It’s a question Christ followers still have to wrestle with two millennia after Jesus asked it, Smith says. And to wrestle with it means grappling with a whole host of other questions.

To be human, Smith asserts, is to have a heart, so it’s not a matter of whether or not we will love something as ultimate. Rather the question is what you will love. And you are what you love.

The implications of this are at the heart of Smith’s new book released in April 2016, You Are What You Love: The Spiritual Power of Habit.

Sprinkled throughout are folksy anecdotes about Smith’s own life as a father, husband, teacher, struggling runner, coffee drinker, and more. He recounts his own transition from eating a Costco hot dog while reading Wendell Berry’s Bringing It to the Table, a book of essays on farming and food that encourages a different approach to eating. It’s an example, he says, of trying to think his way to a new approach while his behavior remained the same.

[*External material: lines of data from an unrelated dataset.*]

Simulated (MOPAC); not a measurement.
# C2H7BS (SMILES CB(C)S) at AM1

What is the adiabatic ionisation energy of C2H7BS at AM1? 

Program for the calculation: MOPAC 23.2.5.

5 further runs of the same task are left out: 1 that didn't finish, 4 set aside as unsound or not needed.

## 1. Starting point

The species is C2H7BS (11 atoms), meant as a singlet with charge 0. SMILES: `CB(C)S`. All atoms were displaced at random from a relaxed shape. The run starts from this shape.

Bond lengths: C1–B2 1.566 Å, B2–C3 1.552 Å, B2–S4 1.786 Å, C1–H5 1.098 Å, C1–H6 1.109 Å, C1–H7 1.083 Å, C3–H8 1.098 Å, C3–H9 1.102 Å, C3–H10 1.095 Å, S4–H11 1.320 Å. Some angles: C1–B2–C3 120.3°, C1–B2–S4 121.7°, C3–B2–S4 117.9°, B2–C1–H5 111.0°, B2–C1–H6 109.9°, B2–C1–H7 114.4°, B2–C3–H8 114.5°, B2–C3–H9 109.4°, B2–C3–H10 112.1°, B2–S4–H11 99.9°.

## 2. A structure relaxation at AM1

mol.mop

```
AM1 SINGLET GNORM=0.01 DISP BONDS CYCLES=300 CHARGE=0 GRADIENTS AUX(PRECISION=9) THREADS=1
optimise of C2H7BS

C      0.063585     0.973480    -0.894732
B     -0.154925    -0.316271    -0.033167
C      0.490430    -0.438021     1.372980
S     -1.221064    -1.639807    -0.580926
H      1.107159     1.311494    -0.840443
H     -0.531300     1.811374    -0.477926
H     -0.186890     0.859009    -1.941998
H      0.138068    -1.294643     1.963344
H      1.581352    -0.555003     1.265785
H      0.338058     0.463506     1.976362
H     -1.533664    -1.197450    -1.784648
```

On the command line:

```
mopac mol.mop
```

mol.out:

Smith writes: “You can’t just think your way to new hungers.” Instead he had to take those “epiphanies of insight” and translate them into new practices. The same is true, he says, for spiritual hungers. “I can’t ‘know’ my way to new habits.”

Such sentiments may seem surprising, coming from a college professor who also is editor-in-chief of the magazine Comment, holds the Gary and Henrietta Byker Chair in Applied Reformed Theology and Worldview, and is a senior fellow with the Cardus think tank.

But he says it is exactly that background that makes him most wary of the tendency to reduce all that we do to the rational, what he calls Descartes’ definition of humans as thinking things.

Descartes said, “I think therefore I am,” and that, Smith says, reduces human beings to “brains on a stick.”
You Are What You Love seeks to expand that definition of humans. Knowledge is not unimportant, Smith is quick to note. But it’s not enough. “You can’t think your way to holiness,” he says.

He adds too that philosophy, his vocation for almost three decades, has helped him think about the very notion of “pursuing” God.

The ultimate aim of this pursuit, Smith says, is to know that all the while God was attracting us. The heart, he notes, is both an engine and a compass. As one hymn poetically puts it, we as people seek God, and afterward we know that it was God all along who moved our souls in such a pursuit.